The Ninth California Audio Show took place July 26-28 at the Hilton Oakland Airport, which has been the hosting venue for the last few years. Our reports on the 2017 CAS can be seen here and here; and on the 2018 show, here and here.
As the hotel’s name suggests, the Hilton is a stone’s throw from the Oakland Airport, and is readily accessible from several interstates. While the location might lack the glamour of San Francisco, it also avoids the costs, parking nightmares, and the hemmed-in between newly-erected highrises feeling that’s so much a part of SF these days.

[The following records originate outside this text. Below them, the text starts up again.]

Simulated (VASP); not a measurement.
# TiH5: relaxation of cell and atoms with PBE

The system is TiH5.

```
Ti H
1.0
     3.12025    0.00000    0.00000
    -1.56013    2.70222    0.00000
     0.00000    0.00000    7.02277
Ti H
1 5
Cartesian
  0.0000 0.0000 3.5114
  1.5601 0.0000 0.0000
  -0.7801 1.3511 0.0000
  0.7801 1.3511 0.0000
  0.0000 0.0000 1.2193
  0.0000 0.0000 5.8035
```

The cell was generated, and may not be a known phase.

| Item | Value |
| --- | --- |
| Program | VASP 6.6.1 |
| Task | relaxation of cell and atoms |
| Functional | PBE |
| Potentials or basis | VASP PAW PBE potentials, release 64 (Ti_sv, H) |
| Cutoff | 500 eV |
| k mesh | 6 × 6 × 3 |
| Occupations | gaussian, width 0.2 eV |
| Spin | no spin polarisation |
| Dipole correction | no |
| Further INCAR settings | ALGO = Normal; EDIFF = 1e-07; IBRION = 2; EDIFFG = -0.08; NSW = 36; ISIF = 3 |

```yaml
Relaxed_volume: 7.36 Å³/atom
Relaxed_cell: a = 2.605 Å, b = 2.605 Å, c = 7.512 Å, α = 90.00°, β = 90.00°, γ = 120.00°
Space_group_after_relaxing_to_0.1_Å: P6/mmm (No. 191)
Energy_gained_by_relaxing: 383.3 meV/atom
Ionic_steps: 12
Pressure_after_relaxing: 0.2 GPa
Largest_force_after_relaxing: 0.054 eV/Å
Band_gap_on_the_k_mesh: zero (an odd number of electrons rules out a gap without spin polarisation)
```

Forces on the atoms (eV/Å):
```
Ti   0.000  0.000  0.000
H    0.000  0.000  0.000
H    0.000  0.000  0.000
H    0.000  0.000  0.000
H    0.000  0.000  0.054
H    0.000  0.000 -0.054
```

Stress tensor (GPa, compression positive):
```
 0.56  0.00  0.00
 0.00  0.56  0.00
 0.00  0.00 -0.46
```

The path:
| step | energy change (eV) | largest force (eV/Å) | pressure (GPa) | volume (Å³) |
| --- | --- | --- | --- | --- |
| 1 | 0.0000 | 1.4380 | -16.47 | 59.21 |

The setting for the show is surprisingly quiet considering how close the airport is—you can look out doorways at the ends of hallways and see planes taxiing down runways. The hotel grounds have plenty of trees and plantings, which offer the chance to escape small exhibit rooms and get a breath of fresh air. As mentioned in previous reports, the show is notable for a congenial, relaxed vibe, and exhibitors comment on the serious and well-informed nature of the attendees. People who actually BUY things. >gasp<
There were a few changes in the show layout this year: previously, registration, the marketplace and a few large exhibit rooms were in a building which also houses the bar and restaurant, while the majority of the exhibits were housed separately in Building V. This year, everything was housed in Building V, which also contained most sleeping rooms. The first floor had registration and the marketplace in the Empire Room; seminars in the Forum Room; five largish exhibits in Boardrooms 1-5; and finally, six regular exhibit rooms (standard hotel rooms with furniture removed). The second floor had nine regular exhibit rooms.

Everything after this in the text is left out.